Blog/Brand: Is it better to ask for permission or forgiveness?
15th May 2020
We’re living in unprecedented times, where only those whose jobs are considered absolutely necessary are allowed to go to work. Shops are closed. Gyms are closed. Pubs are closed.
People across the globe are being told that they’re only allowed to leave the relative safety of their homes if it’s to exercise – maintaining their physical and mental wellbeing – or to get essential supplies.
Never before have we experienced something so crippling, emotionally, socially and financially. Every one of us.
Perhaps the industry that has been hardest hit is the airline industry – both regional and global. People aren’t travelling for business or leisure. Airports are deserted. Aeroplanes are grounded. Companies who – in better times – employ thousands of staff globally, and whose staff put in hundreds of thousands of man hours daily have ground to a complete halt. Flights are universally cancelled. And they’re finding it difficult.
Virgin Atlantic and British Airways – the UK’s two transatlantic carriers have both furloughed staff and announced that they’ve no choice but to make mass redundancies. They’ve both applied for governmental loans to allow them to survive the lockdown in a position where they’re able to resume once people begin to travel again.

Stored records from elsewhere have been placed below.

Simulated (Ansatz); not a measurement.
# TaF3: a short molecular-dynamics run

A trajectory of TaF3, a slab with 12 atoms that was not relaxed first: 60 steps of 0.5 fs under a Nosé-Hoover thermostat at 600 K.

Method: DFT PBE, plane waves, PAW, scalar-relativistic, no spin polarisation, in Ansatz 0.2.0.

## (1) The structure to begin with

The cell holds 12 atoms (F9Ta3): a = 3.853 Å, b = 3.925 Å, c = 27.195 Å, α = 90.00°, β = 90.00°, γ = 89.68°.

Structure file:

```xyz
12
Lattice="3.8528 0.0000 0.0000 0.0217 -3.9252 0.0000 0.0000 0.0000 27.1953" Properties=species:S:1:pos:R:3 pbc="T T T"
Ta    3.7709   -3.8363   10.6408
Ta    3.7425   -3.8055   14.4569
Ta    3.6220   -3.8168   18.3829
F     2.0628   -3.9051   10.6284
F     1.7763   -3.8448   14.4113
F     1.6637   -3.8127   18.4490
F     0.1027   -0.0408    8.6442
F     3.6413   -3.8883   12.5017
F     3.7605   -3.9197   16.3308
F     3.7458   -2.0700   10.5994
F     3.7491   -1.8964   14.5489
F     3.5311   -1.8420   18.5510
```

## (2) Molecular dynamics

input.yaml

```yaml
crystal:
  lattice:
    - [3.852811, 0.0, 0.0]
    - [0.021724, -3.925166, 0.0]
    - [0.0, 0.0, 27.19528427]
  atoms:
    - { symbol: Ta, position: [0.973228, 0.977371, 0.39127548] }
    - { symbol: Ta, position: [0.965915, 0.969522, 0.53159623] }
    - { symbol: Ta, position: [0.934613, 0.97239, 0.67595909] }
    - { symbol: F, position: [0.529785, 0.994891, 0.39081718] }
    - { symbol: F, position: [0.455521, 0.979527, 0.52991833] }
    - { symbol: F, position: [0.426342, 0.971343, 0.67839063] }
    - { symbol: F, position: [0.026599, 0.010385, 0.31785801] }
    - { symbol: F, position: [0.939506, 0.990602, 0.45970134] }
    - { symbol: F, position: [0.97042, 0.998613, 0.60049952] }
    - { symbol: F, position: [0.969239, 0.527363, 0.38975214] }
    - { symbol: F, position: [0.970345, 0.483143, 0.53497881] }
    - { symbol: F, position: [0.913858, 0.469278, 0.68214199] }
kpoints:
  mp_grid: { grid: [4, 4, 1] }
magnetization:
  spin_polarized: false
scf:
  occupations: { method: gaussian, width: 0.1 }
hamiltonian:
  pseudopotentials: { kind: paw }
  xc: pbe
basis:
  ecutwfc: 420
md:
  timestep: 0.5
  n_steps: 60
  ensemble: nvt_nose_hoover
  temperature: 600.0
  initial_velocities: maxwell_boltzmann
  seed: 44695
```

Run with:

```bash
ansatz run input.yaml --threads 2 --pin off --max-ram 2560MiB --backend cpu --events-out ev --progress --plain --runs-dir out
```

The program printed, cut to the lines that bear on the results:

Something that is likely to have a lasting legacy for airlines is their seemingly universal reluctance to fulfil their legal obligation to refund customers when flights have been cancelled.
Social media is awash with disgruntled customers who’ve had their flights cancelled at the very last minute when it was clear that it would be impossible to fly weeks and months in advance.
And once their flight has been cancelled, they’ve been shoe-horned into accepting a voucher or a rescheduled flight, and every obstacle conceivable being placed in the way of them and a refund.
The problem is that if airlines were to offer instant and blanket refunds, some of them would go out of business overnight.
And so, while undoubtedly significant and lasting damage is being done by airlines opting to use cloak and dagger techniques in order to avoid or delay refunding customers, the alternative is that they won’t have a brand to worry about.
If there’s anything that’s worth sacrificing the integrity of your brand over, it has to be survival, right?
As much as I hate to admit it, sometimes it’s better to ask for forgiveness than permission.